My blog is rather small potatoes, so there isn’t much difference between a good post and a bad post, web traffic-wise. But looking critically at one’s own blog is a good exercise, so here goes.
The Best: “Archaeology- What is it?”
This is be my most looked at post-and hence my “best” post.
I attribute it’s popularity to it’s being stuck up on the home page.
The picture may also have something to do with it….a man, a moustache, a saucy smile and a trench. That’s a real photo of a real old timey archaeologist who worked at the Oppidum of Manching in Germany (circa 1930’s).
I had the chance to dig with the Roman-German Commission at Manching and man we all loved that photo- and the old East German Guard Station we got to use as a dig hut.
This is probably the meatiest post on my blog.
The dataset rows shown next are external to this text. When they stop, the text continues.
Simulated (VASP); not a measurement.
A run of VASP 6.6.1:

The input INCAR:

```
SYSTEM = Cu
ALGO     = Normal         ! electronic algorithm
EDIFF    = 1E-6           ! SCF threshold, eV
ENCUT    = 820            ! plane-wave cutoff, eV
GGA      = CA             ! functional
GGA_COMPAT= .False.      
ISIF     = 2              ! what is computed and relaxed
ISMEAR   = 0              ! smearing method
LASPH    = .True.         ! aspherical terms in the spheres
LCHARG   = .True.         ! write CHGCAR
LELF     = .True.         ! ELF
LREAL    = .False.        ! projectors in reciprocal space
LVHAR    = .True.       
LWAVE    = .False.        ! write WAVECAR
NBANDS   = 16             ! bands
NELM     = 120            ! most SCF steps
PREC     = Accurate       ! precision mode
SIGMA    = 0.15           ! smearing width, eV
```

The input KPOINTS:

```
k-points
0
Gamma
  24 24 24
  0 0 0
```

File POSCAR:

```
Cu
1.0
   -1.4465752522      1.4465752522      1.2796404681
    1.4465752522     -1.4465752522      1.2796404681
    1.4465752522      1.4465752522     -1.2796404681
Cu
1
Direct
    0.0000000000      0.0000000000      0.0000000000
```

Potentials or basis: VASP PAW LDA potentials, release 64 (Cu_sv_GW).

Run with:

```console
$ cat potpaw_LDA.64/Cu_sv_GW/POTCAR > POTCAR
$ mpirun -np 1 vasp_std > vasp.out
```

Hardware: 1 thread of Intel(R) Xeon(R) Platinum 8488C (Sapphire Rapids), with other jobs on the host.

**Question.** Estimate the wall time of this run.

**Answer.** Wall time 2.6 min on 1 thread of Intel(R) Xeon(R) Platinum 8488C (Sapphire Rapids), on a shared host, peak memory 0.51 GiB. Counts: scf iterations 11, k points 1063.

The post is the fruit of a real life conversation I had with Damien G. Walters– writer, Guardian columnist, good listener and friend. I was just finishing up my thesis, was academically burned out. Being a freelance writer, Damo was always free for a coffee and chat. One day over said coffee Damo asked me what archaeology was? We got to talking…well he wouldn’t stop asking questions. It surprised me – I actually liked talking about archaeology!
It was Damien to encouraged me to start a blog and eventually, several months later, I did. Damien is all the way in Thailand now, and I am in Canada- but we are still friends on the interwebs- thanks technology!
By the numbers, “More than a fan of Archaeology” is my worst post- only four views- but since people actually commented I consider this post a winner.
My worst post, in terms of low views and no comments, was one of the Christmas posts referencing the gift of our long ago ancestors who gave us opposable thumbs.
This was a piece of whimsy inspired by a picture in an older book on Hominids. Ancient Man- hairy arms using tools. Modern Man- hairy arm in shirt sleeves using tools- hilarious!
Anyhow I am still hoping for that break out post! Maybe a song and dance routine about my thesis à la Dance your Thesis?